MIDTOWN MANHATTAN IS rarely considered among the trendiest of New York’s neighbourhoods. Ask any New Yorker where the cool kids hang out and a list of familiar names like East Village, Hell’s Kitchen and Soho roll off the tongue. More arty residents may claim that Greenwich Village is the place to be, while the moneyed glitterati remain loyal to Upper East Side. Whomever you ask, Midtown rarely makes the cut for the cool list.
So I listened with disbelief when a street-smart New Yorker told me that Midtown is the new place to see and be seen in the city. How can the corporate heartland between 31st and 59th streets now be considered cool, I wondered? Of course Midtown has the Empire State Building, Times Square and the Rockefeller Center, but these are tourist attractions that people only tend to visit once. It’s also home to Saks Fifth Avenue and all the boutiques that you could possibly desire, but even its huge range of shopping has never quite elevated Midtown to the fashionable heights of some of New York’s other districts.
Yet these rumours of a changing Midtown intrigued me, so two weeks and a 15-hour flight later I find myself standing outside Langham Place on Fifth Avenue. If you were to try to pinpoint the middle of Midtown, you’d probably end up at this hotel, which sits in a 60-storey skyscraper between 36th and 37th Streets and counts the Empire State Building among its lofty neighbours.

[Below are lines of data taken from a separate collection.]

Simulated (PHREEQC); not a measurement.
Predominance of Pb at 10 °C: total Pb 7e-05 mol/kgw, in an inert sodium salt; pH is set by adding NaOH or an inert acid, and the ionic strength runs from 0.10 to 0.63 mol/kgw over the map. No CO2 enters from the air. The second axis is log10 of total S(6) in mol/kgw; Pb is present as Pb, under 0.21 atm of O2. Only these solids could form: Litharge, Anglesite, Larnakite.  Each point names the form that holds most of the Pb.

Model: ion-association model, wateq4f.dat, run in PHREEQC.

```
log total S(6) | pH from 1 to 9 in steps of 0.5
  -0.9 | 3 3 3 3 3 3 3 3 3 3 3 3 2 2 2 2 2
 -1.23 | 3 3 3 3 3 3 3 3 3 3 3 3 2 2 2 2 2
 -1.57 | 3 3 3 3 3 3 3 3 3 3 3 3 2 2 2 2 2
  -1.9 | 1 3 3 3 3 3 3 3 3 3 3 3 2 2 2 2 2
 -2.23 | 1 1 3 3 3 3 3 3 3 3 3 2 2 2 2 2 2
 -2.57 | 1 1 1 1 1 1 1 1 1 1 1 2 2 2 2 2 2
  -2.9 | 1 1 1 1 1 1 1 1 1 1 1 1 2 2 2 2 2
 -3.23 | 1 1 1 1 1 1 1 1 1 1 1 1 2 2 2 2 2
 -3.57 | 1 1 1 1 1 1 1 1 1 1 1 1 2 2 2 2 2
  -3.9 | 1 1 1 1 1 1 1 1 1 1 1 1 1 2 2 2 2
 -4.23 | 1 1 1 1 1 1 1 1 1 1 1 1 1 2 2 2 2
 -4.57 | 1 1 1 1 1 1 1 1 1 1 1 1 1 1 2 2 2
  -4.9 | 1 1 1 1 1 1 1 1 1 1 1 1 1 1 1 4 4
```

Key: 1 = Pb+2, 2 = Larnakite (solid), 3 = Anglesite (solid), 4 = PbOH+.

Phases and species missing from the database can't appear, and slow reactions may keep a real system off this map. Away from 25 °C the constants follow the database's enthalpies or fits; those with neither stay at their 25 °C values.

Upon my arrival the staff are so attentive that I don’t even have to push my way through the large revolving door into the marble-clad lobby, a role that I lazily leave to one friendly doorman while another rolls my suitcase through to the front desk. The chirpy concierge is just as helpful and quickly checks me in before whisking me up to my Residence Suite on the 21st floor.
“Residence” is most definitely the key word, as it feels far more like an apartment than a suite. The first thing I notice is a fully fitted kitchen that has a working oven, hob and a family-sized fridge that could hold far more food than I could eat during my four-day stay. Beyond a floating breakfast bar is a large and spacious living room that has enormous windows overlooking the whole of Midtown, from the skyscrapers of Times Square on the left to the spire of the Chrysler Building on the right.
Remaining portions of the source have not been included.